The Company sold residential loans totaling $217.0 million and $444.4 million for the three and six months ended June 30, 2013, respectively, and $165.3 million and $298.9 million for the three and six months ended June 30, 2012, respectively. Servicing rights were retained on $210.1 million and $430.3 million and on $160.0 million and $291.4 million of the residential loans sold for the three and six months ended June 30, 2013 and 2012, respectively. In addition, the Company sold commercial loans totaling $3.0 million and $13.0 million for the three and six months ended June 30, 2013, respectively, and $3.7 million for both the three and six months ended June 30, 2012.
The net gain on the sale of residential loans of $6.5 million and $13.2 million and $3.6 million and $8.0 million for the three and six months ended June 30, 2013 and 2012, respectively, and commercial loan sale losses of $651 thousand and $315 thousand for the three and six months ended June 30, 2013, respectively, and gains of $15 thousand and $33 thousand for the three and six months ended June 30, 2012, respectively, are included as mortgage banking activities in the accompanying Condensed Consolidated Statements of Income.
Mortgage Servicing Rights
When the Company sells financial assets, it may retain servicing rights and/or other interests in the financial assets. The gain or loss on sale depends on the previous carrying amount of the transferred financial assets and the consideration received and any liabilities incurred in exchange for the transferred assets. Upon transfer, any servicing assets and other interests held by the Company are initially recognized at fair value. See a further discussion of fair value in Note 14 - Fair Value Measurements.

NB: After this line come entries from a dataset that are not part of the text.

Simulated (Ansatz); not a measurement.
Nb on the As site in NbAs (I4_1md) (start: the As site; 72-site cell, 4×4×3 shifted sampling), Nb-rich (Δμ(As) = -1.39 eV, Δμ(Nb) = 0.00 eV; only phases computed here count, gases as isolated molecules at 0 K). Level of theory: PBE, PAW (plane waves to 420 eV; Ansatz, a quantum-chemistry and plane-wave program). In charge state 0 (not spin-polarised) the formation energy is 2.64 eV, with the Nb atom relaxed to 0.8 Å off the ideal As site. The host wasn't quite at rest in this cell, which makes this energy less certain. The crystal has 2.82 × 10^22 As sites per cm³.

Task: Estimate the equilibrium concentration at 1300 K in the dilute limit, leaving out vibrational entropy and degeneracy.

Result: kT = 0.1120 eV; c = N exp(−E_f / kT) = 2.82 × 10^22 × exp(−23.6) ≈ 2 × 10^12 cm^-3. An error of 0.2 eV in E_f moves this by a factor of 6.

The Company serviced consumer loans for others totaling $2.2 billion at June 30, 2013 and $2.1 billion at December 31, 2012. Loan servicing fees, net of mortgage servicing right amortization, was $0.7 million and $2.1 million and $0.5 million and $1.2 million for the three and six months ended June 30, 2013 and 2012, respectively, and is included as a component of loan related fees in the accompanying Condensed Consolidated Statements of Income.